Last week the fashion district in New York held a spirited rally to save the garment center. Held near the Needle and Button statue, the crowd of 600-800 people listened attentively to Controller Bill Thompson, City Council Speaker Christine Quinn, and Designer Nanette Lepore speak about bringing legislation to promote production in the garment center and honor the city zoning for manufacturers.

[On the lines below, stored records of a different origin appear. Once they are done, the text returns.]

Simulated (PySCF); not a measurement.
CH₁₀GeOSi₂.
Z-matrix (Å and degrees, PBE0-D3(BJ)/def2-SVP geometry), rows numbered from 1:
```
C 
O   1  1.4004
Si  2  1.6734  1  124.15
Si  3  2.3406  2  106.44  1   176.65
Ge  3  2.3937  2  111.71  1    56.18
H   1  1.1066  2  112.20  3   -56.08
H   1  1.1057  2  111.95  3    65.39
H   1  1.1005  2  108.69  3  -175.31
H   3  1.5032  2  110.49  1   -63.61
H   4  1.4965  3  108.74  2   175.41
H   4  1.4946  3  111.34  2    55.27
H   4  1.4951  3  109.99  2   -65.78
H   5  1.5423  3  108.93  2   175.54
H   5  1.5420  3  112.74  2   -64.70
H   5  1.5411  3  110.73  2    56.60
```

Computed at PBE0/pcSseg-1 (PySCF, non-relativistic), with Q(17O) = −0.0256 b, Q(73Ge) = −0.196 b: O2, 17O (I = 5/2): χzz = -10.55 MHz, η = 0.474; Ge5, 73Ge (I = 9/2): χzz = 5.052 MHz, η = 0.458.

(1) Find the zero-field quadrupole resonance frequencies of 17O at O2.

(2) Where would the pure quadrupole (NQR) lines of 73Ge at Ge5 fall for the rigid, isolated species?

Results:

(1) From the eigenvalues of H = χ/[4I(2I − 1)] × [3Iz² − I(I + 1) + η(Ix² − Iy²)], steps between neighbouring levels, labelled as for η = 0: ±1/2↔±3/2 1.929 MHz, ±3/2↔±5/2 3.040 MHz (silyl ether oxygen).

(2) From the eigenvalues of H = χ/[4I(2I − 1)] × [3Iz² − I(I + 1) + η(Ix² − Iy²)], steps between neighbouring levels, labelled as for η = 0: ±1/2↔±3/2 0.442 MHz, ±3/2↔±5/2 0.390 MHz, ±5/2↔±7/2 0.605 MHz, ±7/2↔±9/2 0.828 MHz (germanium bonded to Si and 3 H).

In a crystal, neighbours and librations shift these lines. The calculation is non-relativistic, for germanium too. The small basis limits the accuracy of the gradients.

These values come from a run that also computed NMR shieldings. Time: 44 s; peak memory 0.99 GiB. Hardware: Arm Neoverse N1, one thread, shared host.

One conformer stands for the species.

From what I read in the Examiner, I was a little confused as to what the solution was. At the beginning of the article it states:
"In 1987 Ed Kotch zoned the side streets of the garment district to remain fashion-manufacturing facilities. With 200,000
jobs in the garment center at that time the impact of rents chasing out
manufacturers would be devastating to the community and unemployment
deficit. As times have changed and more companies outsource production can we still rationalize this zoning? 'We continue to lose jobs, zoning isn’t an effective mechanism for job preservation. It continues to diminish' [Barbara Randall President of the Fashion Center] says. What
can we do that is meaningful? Everyone claims that the rents are too
high but yet Randall tells me the garment center has the lowest rents
After reading that jumble of concerns I assumed the rest of the article would go on to explain how to solve the problem, but the article and quotes seem to vary between zoning not being any help and then saying it is imperative, with no identification of how to get more work in the factories. Bad journalism or ineffective rally?
Either way If
the garment center loses its local manufactures it is likely to lose the trade altogether and eliminate the possibility of new or small local designers from producing their collections. Leaving fashionable Americans to wear the same old-same old or huge brands. It is also about the American workforce. Let's figure this out.